The Film That Got Away: Raging Bull


By Christian DiMartino

Title: Raging Bull

Genre: Drama, Sports

Release Date: Dec. 19, 1980

Film Rating: R

Leads: Robert De Niro, Joe Pesci, Cathy Moriarty

Writer(s): Paul Schrader, Mardik Martin (Based on the novel by Jake La Motta)

Director: Martin Scorsese

Ranking the films of Martin Scorsese is an extremely difficult thing to do, considering just how many great movies he has made throughout his career. This is the man who brought us Goodfellas, Gangs of New York, The Wolf of Wall Street, Taxi Driver (a film I have reviewed in the past), and many more. My personal favorite is The Departed, which won the Best Picture Oscar in 2006 (and, after an extremely long wait, scored Scorsese his first Oscar win). His second best movie, without question, is Raging Bull.
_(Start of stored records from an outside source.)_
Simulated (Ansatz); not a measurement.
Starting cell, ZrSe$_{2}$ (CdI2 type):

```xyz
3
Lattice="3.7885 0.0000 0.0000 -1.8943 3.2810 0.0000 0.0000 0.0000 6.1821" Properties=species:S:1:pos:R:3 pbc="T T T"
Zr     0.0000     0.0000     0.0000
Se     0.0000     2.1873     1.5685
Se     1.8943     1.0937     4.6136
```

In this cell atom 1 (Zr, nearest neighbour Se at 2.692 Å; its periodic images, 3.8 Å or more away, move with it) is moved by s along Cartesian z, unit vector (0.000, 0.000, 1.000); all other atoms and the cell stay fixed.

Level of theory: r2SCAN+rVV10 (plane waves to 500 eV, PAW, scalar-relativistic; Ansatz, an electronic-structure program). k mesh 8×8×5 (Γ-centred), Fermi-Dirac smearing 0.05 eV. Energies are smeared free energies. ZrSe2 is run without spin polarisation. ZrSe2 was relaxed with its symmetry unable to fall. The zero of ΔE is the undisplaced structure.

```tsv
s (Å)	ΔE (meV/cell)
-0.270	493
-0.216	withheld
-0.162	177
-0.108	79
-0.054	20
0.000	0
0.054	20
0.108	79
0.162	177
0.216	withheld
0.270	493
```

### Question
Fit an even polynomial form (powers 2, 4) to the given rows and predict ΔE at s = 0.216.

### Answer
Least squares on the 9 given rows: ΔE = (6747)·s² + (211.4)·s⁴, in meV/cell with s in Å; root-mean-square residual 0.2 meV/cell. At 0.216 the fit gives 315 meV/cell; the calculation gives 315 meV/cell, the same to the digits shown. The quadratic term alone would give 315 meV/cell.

Raging Bull tells the true story of a heavyweight boxer named Jake La Motta (played to absolutely terrifying perfection by Robert De Niro). La Motta, judging from other boxing movies, is nothing like Rocky Balboa or James “Cinderella Man” Braddock. While those two were loving, caring gentlemen, La Motta is just a monster. He takes his rage from within the ring and releases it into his personal life. The film follows his rise and fall, as his madness and anger drives away the people he loves the most, including his brother Joey (Joe Pesci) and his wife Vickie (Cathy Moriarty).

Raging Bull is considered a sports movie, but I beg to differ. Rather, it is more of a character study of a sociopath, and a great one at that. This film marked the fourth time that Scorsese and De Niro teamed up, and this is easily their best collaboration. Raging Bull is powerful stuff.

It is a fascinating, and in its own way, terrifying film. The film does not really have a character to root for, but that is sort of Scorsese’s gift: he knows how to make these terrible, crazy people watchable. It has worked for him on numerous occasions (The Wolf of Wall Street, The King of Comedy, to name a few).

In the end though, this movie might not have been as special if De Niro was not in it. De Niro, in some ways, is this movie. All of the acting here is great, but De Niro stands out from the rest. There is one scene in particular, in which Jake accuses Joey of sleeping with his wife and attacks him. That scene alone shows La Motta for what he really is: a raging bull. De Niro will never do anything like it ever again. It is among the finest performances I have ever seen.

The film won two Oscars, including Best Actor (De Niro) and Best Film Editing. It was also nominated for Best Picture, Director, Supporting Actor (Pesci), and Supporting Actress (Moriarty). It lost Best Picture and Director to Robert Redford’s powerful film Ordinary People. So, now, my real point emerges. Although Ordinary People is a great movie, I guarantee you that if Robert Redford sat down in a room and watched Ordinary People and Raging Bull back to back, he would admit Raging Bull is better, because it is.

It blows my mind that this film, along with Taxi Driver and Goodfellas sent Scorsese home empty handed. All three of these films should have won Best Picture, and it still irritates me. Raging Bull is such a great movie. This movie holds you in its grip and does not let go until the very end. So, due to its Oscar snubs, and the fact that I know nobody who has seen it, this truly is a film that got away.